L1 visa (Intercompany Transferee visa) category allows multinational companies to transfer certain types of employees from a qualified foreign office to the US to continue employment. This is extremely helpful for companies conducting business in both the United States and in foreign countries.
As it is necessary to transfer employees between offices in the different countries at times. L1 visa attorney, Benjamin Islas, has successfully obtained L1 visas for professionals in several industries such as technology, trading, automotive industry, etc.
The H-1B visa provides the opportunity for foreign professionals to work in the United States. It allows the employer to hire qualified foreign workers in the U.S. in specialty occupations on a temporary basis. The foreign professional has the opportunity to obtain a U.S. based position based on his/her acquired skills. In order to be eligible for the H-1B Visa, the U.S. employer and potential employee are obligated to adhere the U.S.C.I.S. conditions and regulations. The H-1B visa requirements strive to ensure that the U.S. employer and foreign professional comply with the U.S. employer and foreign professional comply with the Department of Labor standards. A major part of this compliance is filing for a Labor Condition Application (LCA).
Once the U.S.C.I.S approves the H-1B petition filed by the employer, the foreign worker can then get the H-1B Visa stamped at a U.S. embassy abroad or change status if he/she is already present in the U.S. The H-1B visa is granted for an initial 3 years period unless listed as a Chile or Singapore National. There are additional H-1B visa requirements that must be followed by both the petitioner (employer) and the beneficiary (employee).
If the petitioner is obtaining attorney representation or H-1B lawyer, the petitioner must file a G-28 form. The G-28 should have all sections of the form completed. This entails a signature and printed name of the attorney and the signature of the petitioner.
The U.S. employer is required to submit Form ETA-9035 (Labor Conditions Application). The Labor Condition Application is mandated to be filed online through the Department of Labor Certification Application.
The I-129 must have a completed H Classification supplement which is located on pages 11 & 12 of the form.

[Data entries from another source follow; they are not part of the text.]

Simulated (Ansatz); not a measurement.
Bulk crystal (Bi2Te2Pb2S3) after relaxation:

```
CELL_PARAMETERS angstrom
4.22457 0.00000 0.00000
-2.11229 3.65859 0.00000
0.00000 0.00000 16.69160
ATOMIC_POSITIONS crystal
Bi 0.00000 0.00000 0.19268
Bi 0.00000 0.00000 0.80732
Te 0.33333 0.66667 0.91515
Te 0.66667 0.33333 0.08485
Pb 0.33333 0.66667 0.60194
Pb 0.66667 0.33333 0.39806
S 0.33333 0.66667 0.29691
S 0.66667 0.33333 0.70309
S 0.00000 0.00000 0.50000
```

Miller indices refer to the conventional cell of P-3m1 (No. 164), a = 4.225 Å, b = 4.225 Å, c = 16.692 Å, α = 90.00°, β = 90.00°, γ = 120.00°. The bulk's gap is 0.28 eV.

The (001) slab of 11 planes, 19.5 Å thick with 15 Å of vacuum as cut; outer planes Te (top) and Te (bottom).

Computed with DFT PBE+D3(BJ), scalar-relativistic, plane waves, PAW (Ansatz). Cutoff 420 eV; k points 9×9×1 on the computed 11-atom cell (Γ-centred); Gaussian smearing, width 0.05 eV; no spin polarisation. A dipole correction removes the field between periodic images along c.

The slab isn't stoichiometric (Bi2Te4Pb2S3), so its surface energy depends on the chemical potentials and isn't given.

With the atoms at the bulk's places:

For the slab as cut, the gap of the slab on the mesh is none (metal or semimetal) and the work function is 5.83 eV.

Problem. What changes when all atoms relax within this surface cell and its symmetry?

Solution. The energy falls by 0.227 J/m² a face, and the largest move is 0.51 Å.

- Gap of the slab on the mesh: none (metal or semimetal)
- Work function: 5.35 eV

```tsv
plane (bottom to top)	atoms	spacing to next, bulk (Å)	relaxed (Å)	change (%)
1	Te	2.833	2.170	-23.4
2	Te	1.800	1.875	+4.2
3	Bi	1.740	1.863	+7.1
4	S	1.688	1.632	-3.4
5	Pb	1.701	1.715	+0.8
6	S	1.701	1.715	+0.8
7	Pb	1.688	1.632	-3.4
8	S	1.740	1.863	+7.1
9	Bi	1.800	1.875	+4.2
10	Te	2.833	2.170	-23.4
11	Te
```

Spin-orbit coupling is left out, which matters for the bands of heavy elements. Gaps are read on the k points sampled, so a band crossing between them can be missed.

The petitioner is required to ensure proper completion of the H-1B Data Collection and Filing Fee Supplement. H-1B Data Collection and Filing Fee Supplement is on pages 17-19 on the Form I-129.
The E-1 & E-2 Investor Visas are an appealing option for foreign business persons, investors, managers, and employers who wish to stay in the US for extended periods of time to oversea:
1) an enterprise that is engaged in trade between the United States and a foreign country; or
2) a major investment in the United States.
Who is Qualified?
The E-visa isn't just for anyone who has a trade or investment. This visa class is exclusively for what the U.S.C.I.S. terms treaty traders and investors. This means that all applications must be nationals of a country that holds a treaty of trade and commerce with the United States. There is a list of those treaty nations provided by the U.S. State Department.
The regulations state that you must be a national of one of these countries, but you do not need to be currently living there. If you are unsure whether or not you qualify under this requirement, speak with my office.
If your company needs to bring someone with extraordinary ability into the US for work, you should consider consulting with an O-1 Visa lawyer.
An O-1 visa is designed to allow foreigners at the very top of the arts, sciences, sports, education, business, motion picture or television industries entry into the U.S. for work for an additional period of up to 3 years.
O-1 Visa extensions can be obtained if the person of extraordinary ability is needed in the US beyond 3 years. An important reason to consider an O-1 Visa when possible is that essential assistants of the person with extraordinary ability can qualify for an O-2 visa, which allows them entry into the United States for work as well. For example, a scientist might be able to obtain an O-2 visa for an essential lab assistant or an actor may need an O-2 for a publicist.
The Employment Based Fifth Preference Category, or EB-5, was created to attract foreign capital to the United States in order to create more job opportunities and benefit the U.S. economy.
10,000 EB-5 immigrant visas available annually. In 1992 and regularly reauthorized since then, 3,000 EB-5 visas are also set aside for investors in Regional Centers designated by U.S.C.I.S. based on proposals for promoting economic growth.
There are 2 distinct EB-5 pathways for an immigrant investor to gain lawful permanent residence for themselves and their immediate family--the Basic Program and Regional Center Pilot Program.
Both programs require the immigrant to make a capital investment of either $500,000 or $1,000,000 (depending on whether the investment is in a Targeted Employment Area [TEA] or not in a new commercial enterprise located in the United States. TEA is defined by law as a rural areas or an area that has experienced high unemployment in the United States of at least 150% if the national average.
The new commercial enterprise must create or preserve 10 full time jobs for qualifying US workers within 2 years (or under certain circumstances, within a reasonable time.